I was puzzled at the time why Arthur Carter would also be the publisher of the Nation Magazine, a journal that I had a strong identification with in the late 1980s and even sent donations to from time to time. Of course, it is much clearer to me in hindsight that Carter was part of a process to shift the magazine to the right, where it now sits as a kind of Kerberos of liberal orthodoxy.
I remember Bushnell’s column leaving me cold at the time. It was a hodge-podge of fictionalized references to the nightlife of Eurotrash, investment bankers, models and freelance writers that she had access to. Her columns left me cold because I had some familiarity with this world as well and what I saw left much to be desired. Escorted by an old friend from Hollywood and the Catskills, I had spent enough time in Nell’s (a trendy disco), the Hotel Chelsea (a Warhol hangout) and art galleries to know that these were not places to have an intelligent conversation, which for me is the ultimate aphrodisiac.

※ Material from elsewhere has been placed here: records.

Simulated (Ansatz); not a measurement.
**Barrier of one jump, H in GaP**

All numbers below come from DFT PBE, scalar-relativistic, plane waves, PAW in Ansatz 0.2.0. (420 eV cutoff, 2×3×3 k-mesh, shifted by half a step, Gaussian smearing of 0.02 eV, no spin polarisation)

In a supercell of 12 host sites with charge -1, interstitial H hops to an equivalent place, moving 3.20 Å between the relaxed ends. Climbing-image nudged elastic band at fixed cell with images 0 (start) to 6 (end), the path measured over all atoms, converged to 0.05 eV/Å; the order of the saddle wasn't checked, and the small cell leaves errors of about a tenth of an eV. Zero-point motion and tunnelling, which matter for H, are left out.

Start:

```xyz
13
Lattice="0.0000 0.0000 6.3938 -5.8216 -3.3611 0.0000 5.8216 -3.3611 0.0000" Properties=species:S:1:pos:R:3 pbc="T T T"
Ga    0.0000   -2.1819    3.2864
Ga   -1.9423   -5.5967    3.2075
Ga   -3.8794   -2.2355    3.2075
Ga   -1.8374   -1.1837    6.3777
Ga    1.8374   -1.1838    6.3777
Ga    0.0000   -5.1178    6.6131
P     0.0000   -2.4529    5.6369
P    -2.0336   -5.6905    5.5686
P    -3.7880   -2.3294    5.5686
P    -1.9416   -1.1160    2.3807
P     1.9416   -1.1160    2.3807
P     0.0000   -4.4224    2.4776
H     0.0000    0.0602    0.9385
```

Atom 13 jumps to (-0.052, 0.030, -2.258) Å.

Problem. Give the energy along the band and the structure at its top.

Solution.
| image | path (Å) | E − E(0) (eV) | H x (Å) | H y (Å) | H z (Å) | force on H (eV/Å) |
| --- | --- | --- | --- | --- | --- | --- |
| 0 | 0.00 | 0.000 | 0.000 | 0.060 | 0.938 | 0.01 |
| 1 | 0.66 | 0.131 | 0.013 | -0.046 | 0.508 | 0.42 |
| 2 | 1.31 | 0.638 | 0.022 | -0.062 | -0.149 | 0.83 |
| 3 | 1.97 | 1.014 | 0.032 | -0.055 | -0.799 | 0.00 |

Bushnell’s columns were transformed eventually into the highly acclaimed HBO series, which had its final episode last week. Co-Producer Sarah Jessica Parker played Carrie Bradshaw, who is loosely modeled on Bushnell. The three other lead characters were single females who like her were on a nonstop hunt for sexy men, great restaurants and drop-dead designer clothing. You never find any reference to the other NYC in this show. The stars never take subways, they are never confronted by homeless people and they never worry about AIDS. In other words, their NYC has about as much connection to the real thing as a Woody Allen movie, or its antecedent in another troubled time, the movies of Fred Astaire.
I would also have to confess that I became a big fan of this show over the past few months. I will explain why momentarily.
For people who had been watching the show for a long time, especially women who identified with the four co-stars, the final episode was a major event. People gathered together to watch it. The New York Times reported:
What better way to mark the end of “Sex and the City” than a ménage à 50?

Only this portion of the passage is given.